# Kerodon

$\Newextarrow{\xRightarrow}{5,5}{0x21D2}$ $\newcommand\empty{}$

Notation 6.2.5.6. Let $\operatorname{\mathcal{C}}$ be an $\infty$-category and let $S$ be a class of short morphisms for $\operatorname{\mathcal{C}}$. We let $\operatorname{\mathcal{C}}^{\mathrm{short}} \subseteq \operatorname{\mathcal{C}}$ denote the simplicial subset consisting of those simplices $\sigma : \Delta ^ n \rightarrow \operatorname{\mathcal{C}}$ having the following property:

$(\ast )$

For every pair of integers $0 \leq i \leq j \leq n$, the induced morphism $\sigma (i) \rightarrow \sigma (j)$ belongs to $S$.

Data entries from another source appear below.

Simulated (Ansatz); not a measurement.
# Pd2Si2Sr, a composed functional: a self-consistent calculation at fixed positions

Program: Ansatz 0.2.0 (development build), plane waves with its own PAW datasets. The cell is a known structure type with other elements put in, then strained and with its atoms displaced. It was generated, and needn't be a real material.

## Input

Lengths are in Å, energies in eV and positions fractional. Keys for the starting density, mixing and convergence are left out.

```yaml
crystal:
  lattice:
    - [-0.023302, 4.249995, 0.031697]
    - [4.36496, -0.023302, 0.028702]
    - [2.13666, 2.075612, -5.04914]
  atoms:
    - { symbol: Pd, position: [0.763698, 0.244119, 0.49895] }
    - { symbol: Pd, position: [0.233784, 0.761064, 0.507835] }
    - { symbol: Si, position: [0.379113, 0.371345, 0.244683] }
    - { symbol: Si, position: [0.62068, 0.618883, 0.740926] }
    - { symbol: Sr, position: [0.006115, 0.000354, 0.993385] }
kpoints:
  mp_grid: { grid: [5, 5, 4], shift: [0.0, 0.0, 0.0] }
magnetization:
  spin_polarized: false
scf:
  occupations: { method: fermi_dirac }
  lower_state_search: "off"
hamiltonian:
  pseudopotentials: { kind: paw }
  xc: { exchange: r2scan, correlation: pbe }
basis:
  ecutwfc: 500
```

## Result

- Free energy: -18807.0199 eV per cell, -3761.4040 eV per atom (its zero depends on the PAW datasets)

Note that, since $S$ contains all identity morphisms of $\operatorname{\mathcal{C}}$, condition $(\ast )$ is automatically satisfied in the case $i = j$. In particular, every vertex of $\operatorname{\mathcal{C}}$ is contained in $\operatorname{\mathcal{C}}^{\mathrm{short}}$, and an edge of $\operatorname{\mathcal{C}}$ is contained in $\operatorname{\mathcal{C}}^{\mathrm{short}}$ if and only if belongs to $S$.